Google's YouTube Must Help Detect Illegal Uploads, Court Says
April 20 (Bloomberg) -- Google Inc., the world's biggest Internet search engine company, partly lost a German copyright infringement suit over how much it must do to remove illegal music videos from its YouTube website.
A Hamburg court partly ruled in favor of a suit brought by German music royalty collecting society GEMA that argued Google doesn't do enough to monitor YouTube content. Google must implement features to detect future violations if a rights holder alerts the company, Presiding Judge Heiner Steeneck said in a ruling that gave both sides reason to declare victory.
"But YouTube isn't the perpetrator here, it's those people who illegally upload songs," Steeneck said. "That's why YouTube doesn't have to search all videos uploaded in the past. It only has to help detect videos from the moment it is alerted about possible violations."
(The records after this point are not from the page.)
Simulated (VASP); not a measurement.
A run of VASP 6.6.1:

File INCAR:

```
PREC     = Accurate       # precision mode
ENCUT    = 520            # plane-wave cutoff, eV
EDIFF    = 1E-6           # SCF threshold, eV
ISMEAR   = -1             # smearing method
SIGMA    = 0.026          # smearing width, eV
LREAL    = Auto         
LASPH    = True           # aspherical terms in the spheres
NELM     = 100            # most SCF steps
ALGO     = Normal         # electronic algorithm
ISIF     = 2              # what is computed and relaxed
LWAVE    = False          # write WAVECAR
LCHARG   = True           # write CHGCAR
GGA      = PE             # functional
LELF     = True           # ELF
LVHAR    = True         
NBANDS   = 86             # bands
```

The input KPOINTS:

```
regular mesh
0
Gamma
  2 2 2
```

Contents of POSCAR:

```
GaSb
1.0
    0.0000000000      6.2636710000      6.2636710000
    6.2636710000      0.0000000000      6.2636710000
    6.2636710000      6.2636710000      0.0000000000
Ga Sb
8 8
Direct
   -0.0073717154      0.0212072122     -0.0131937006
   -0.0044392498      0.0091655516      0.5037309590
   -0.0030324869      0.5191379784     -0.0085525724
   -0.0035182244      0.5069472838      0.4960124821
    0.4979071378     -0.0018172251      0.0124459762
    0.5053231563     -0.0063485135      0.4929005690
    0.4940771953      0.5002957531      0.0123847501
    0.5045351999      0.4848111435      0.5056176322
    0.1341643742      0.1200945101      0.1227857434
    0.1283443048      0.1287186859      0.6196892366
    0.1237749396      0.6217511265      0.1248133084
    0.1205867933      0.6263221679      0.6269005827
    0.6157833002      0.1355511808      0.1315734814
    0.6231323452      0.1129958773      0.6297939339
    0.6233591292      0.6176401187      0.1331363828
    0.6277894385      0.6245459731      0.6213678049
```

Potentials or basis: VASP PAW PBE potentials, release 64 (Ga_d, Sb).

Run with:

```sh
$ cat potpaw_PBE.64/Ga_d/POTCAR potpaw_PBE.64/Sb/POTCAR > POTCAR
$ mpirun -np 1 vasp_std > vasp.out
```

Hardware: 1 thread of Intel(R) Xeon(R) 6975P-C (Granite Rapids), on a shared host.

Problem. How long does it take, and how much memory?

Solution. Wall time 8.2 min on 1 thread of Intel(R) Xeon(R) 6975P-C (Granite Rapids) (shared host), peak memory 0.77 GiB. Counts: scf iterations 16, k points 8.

The suit was filed in 2010 after talks between GEMA and Google on license fees for songs played on YouTube faltered. GEMA collects royalties for composers and songwriters. An earlier agreement between the two sides expired in 2009. Google has reached licensing agreements with about 40 collecting societies from other nations.
While Google maintained that that it provides enough mechanisms for rights holders to detect violations, GEMA sought a ruling expanding YouTube's obligations to any illegal upload in the past. The court ruled that YouTube's must add a word search to help detect videos. The current "ContentID" application, whcih allows searches for audio content, isn't enough, according to the judges.
"This is a good ruling for us as YouTube must react once it is alerted," said Kerstin Baecker, GEMA's lawyer. "So far they have said they don't have to do anything."
Google spokesman Kay Oberbeck said the ruling provides legal certainty and is important "for artists, musicians and fans."
Both sides said they will decide whether to appeal the part of the ruling they lost after studying the written judgment.
Today's case is LG Hamburg, 310 O 461/10.